1. This appeal is directed against an order granting an application for review of judgment. The Subordinate Judge heard an appeal ex parte and decreed it on the 13th January 1909. On the 5th April 1909, the respondent, who was absent at the original hearing, applied for review of judgment. The application was granted on the 2nd June, the original judgment was discharged and the appeal ordered to be re-heard. This appeal is directed against that order and in support of it, it has been argued that the review has been granted on insufficient grounds.
2. A preliminary objection has been taken by the respondent to the competency of the appeal as it is not based on any of the grounds mentioned in Order XLVII, Rule 7 of the Code of 1908. In answer to this contention, the learned Vakil for the appellant has argued that an unrestricted right of appeal is conferred by Order XLIII, Rule (1) Clause (w) of the Code, which provides for an appeal against an order under Rule 4 of Order XLI granting an application for review. In our opinion, the appeal is clearly incompetent.
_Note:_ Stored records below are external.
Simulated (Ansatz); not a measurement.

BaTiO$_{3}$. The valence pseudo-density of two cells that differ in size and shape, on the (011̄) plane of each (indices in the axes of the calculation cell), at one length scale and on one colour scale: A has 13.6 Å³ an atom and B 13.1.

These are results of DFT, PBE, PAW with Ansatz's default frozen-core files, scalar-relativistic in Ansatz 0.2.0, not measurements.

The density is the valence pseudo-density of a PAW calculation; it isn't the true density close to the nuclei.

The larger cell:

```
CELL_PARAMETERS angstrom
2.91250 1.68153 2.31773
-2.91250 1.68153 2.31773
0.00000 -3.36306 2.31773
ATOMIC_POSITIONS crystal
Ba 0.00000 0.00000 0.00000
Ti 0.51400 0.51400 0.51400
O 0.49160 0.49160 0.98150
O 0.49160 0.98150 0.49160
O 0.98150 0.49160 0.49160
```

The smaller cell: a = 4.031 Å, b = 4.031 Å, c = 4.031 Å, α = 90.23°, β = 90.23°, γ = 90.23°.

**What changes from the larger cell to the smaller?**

3. It is not disputed that under Section 629 of the Code of 1882, f o which corresponds Rule 7 of Order XLVII of the Code of 1908, an appeal against an order granting a review could be maintained only on the three grounds specified in the section. This is conclusively established by the cases of Bombay and Persia Steam Navigation Co. v. S.S. Zuari 12 B. 171; Daryai Bibi v. Badri 18 A. 44; Har Nandan v. Behari 22 C. 3; Baroda Churn v. Gobind Prashad 22 C. 984; Purna Chandra v. Nil Madhub 5 C.W.N. 485; Mahabir v. Nathni 1 C.W.N. 338; Munni Ram Chowdhry v. Bishen Perkash Narqin 24 C. 878. The learned Vakil for the appellant has, however, suggested that the right of appeal has been widened under the Code of 1908, because under the Code of 1882 there was no provision corresponding to Clause (w) Rule 1 of Order XLIII. This contention is clearly erroneous. That clause has to be read along with Rule 7 of Order XLVII of the Code as otherwise the restrictive provisions contained in Rule 7 would become absolutely nugatory. The object of the Legislature plainly was to provide explicitly that an order granting a review is appealable. This supplies the omission in the Code of 1882 under which the right of appeal was given only by implication and also makes it plain that a second appeal is barred under Section 104, Sub-section (2). Gopal Das v. Alaf Khan 11 A. 383: Than Singh v. Chundun Singh 11 C. 296; Papayya v. Chelamayya 12 M. 125. We hold accordingly that this appeal is incompetent and must be dismissed with costs. The hearing-fee is assessed at one gold mohur.
4. This judgment, it is conceded, will govern the Appeals from Orders Nos. 369 to 372 of 1909, which are also dismissed with costs, one sold mohur in each case.